Is it just me that has noted that the burden of compliance is ever increasing and becoming impossible to meet.

At some operations I know, there have been people working almost non stop on writing operations manuals for the majority of a decade and it’s still nowhere near done.

The extra staff required to meet regulatory compliance is eye watering. The work load and stress caused by CASA compliance is just incredible.

The majority of the burden stems from the most poorly structured and written suite of rules I have ever seen.

Very few Australian regulations are written in a style for operators or end users but designed to be for lawyers to form the noose with which to hang an operator after an event.

I have nightmares about getting a good working knowledge on the current regulatory Flight Duty times when flight operations cross into 3 or 4 of the Annex definitions.

Part of the burden is also self inflicted because the Operations Manuals are no longer just one simple manual but now a never ending suite of volumes that are each of a size and complexity such that they are almost impossible to have a good working knowledge of let alone retain.

Combine the above with the poorly written extra curricular studies (CRM, RVSM, RNP, TCAS, EGPWS, HF, TEM, EMERGENCY DRILLS, DGs) and I see how costs just skyrocket- because it must be almost impossible to make a profit under this burden.

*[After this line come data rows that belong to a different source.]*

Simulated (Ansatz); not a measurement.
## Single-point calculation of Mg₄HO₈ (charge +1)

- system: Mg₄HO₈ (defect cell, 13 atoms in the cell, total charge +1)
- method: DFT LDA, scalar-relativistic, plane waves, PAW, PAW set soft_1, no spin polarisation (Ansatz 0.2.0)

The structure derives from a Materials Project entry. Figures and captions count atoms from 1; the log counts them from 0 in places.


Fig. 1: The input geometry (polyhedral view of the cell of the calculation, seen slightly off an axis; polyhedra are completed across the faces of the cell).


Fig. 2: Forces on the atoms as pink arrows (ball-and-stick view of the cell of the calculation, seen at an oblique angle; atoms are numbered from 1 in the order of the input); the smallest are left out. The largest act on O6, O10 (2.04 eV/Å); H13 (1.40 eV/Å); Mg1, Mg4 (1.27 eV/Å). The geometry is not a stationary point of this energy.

And it is certainly not SAFER.

Safe is NOT having an 800 page AIP, a 1000 page Operating Manual suite and untold hundreds of pages of CARs, CASRs, CAOs, MOSs, and NOTAMs to recall when things go wrong on a dark and stormy night or when your eyeballs are hanging out during a miserable grey wet first light approach after an oceanic or ITCZ crossing. At that point there are only a handful of numbers that are important and they may all be in an AFM for which there is no longer working brain space to store.

I see that it’s time for operators to stand up and stop this snowball effect. It’s time that we got back to some good simple flying basics in this way too complicated CASA regulatory world. For a start it’s long overdue that we had regulations written for operators and not lawyers and Ops Manuals that were designed for operating and not arse covering.